The judge said that the parents had the capacity to love their boys, but not the capacity to bring them up.

Image: Gavel

THE PARENTS OF two disabled boys agreed with a judge that they didn’t have the capacity to raise their sons, allowing them to stay in care.

The case is detailed in the latest Child Care Law Reporting Project, which details 24 separate cases.

The report has also published Court Service data for last year, which shows a fall in the number of child care applications sought, down 601 from 2012 to 8,714.

This was mainly accounted for by a fall in the number of care orders.

In the case of two parents of boys with intellectual difficulties in a rural town, the judge told the parents “This is solely a question of capacity. You have all the capacity in the world to love your boys, but you don’t have the capacity to bring them up to function in society.”

An older child had been in care but had returned to his parents as a teenager and was now living with them. The parents’ solicitor suggested this might happen with the younger children.

A psychologist who had assessed the children said that their emotional and social functioning was very poor and this would all come up again when they reached puberty and adolescence.

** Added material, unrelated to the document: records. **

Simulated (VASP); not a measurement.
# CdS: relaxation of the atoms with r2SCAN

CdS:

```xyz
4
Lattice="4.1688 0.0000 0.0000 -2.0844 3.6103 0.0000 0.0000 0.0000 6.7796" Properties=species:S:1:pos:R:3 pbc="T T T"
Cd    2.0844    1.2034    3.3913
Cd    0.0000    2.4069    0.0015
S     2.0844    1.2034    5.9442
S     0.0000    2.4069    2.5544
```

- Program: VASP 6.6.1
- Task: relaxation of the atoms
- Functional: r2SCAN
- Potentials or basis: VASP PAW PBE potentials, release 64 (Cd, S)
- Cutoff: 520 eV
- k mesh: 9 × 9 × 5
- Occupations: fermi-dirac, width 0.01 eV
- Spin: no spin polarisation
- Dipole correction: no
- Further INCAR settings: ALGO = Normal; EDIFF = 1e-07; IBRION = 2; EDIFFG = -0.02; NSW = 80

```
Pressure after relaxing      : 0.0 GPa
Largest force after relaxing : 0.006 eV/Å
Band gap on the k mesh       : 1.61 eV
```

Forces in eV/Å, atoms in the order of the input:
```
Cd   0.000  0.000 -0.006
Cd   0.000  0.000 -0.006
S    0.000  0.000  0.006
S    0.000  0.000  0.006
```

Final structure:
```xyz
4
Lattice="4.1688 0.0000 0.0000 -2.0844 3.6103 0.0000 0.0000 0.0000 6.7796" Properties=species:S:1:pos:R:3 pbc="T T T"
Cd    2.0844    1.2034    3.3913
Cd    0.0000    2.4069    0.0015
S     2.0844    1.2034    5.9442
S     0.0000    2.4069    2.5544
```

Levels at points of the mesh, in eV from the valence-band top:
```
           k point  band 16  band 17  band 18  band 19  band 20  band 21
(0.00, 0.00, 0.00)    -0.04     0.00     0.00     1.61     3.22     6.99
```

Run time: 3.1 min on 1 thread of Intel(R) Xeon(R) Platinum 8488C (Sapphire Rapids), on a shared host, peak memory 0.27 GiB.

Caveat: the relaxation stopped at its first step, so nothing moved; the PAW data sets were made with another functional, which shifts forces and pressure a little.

The parents’ solicitor said that they accepted the boys were doing better in school since going into care. The social worker said the children very much felt their parents loved them. The social work department would be very happy to extend family visits. The parents had advocates who were cooperating with authorities. The social work department would extend access, including overnights, in the next few weeks.

“Till they are 18 is a very long time,” the father said. “Can there be a review? See how we’re getting on?”

“Absolutely,” the judge replied, fixing a review in two years’ time.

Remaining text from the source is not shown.